Volcanic activity at the Soufriere Hills volcano has remained at a moderate to high level overnight, dominated by rock falls signals and repetitive hybrid events. The largest rock falls of the period since 16:00 on 1 June were at 22:20 on 1 June and 00:56 and 06:45 on 2 June; the earliest one was of a size commonly associated with small pyroclastic flows down the Tar River valley.
Hybrid events continue to occur at a rate of one every 1.5 to 2 minutes, although their amplitudes are rather variable.
The regional event at 20:25 on 31 May and reported yesterday morning had a confirmed magnitude of 4.0 and occurred at a depth of about 14 km, 110 km east of Montserrat. A teleseismic wave was recorded by the seismic network last night at 22:56; these waves are related to large earthquakes occurring far from Montserrat but with sufficient energy to travel great distances around the world.

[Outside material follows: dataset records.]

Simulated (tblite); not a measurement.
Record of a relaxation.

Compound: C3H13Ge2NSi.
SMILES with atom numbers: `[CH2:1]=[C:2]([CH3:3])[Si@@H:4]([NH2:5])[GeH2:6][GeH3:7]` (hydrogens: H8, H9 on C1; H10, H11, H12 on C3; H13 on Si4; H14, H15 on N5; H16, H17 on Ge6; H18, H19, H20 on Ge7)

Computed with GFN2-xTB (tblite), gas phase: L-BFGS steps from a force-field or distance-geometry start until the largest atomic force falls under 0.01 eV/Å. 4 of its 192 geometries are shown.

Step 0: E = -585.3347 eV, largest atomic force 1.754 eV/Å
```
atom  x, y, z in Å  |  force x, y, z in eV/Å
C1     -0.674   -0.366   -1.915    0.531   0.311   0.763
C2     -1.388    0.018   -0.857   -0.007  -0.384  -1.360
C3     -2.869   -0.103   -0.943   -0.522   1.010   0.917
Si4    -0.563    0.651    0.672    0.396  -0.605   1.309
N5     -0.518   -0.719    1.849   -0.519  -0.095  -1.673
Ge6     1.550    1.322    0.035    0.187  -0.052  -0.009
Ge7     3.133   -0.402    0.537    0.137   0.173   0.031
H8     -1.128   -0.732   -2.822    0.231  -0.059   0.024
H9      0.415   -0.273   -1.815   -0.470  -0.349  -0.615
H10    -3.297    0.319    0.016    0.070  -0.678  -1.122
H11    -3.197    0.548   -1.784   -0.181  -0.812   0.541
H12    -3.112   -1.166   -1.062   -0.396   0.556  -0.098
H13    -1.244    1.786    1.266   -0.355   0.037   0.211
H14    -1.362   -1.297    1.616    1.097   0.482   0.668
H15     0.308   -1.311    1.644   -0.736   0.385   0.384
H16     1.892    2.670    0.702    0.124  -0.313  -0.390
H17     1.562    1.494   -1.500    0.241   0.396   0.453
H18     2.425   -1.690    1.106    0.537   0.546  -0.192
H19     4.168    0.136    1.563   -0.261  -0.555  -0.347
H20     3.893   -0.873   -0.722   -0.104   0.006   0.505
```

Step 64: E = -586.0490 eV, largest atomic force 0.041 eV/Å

The volcano was covered by low cloud cover early this morning with steam emission helping to obscure clear views of the summit. Several small ash plumes associated with rock fall signals have been seen drifting over the Upper Amersham area overnight.
The MVO still views the situation at the Soufriere Hills Volcano with grave concern and the scientists continue to urge that visits to the evacuated zone be kept to a minimum. The Tar River, Long Ground and Whites areas are extremely dangerous, and should not be entered under any circumstances.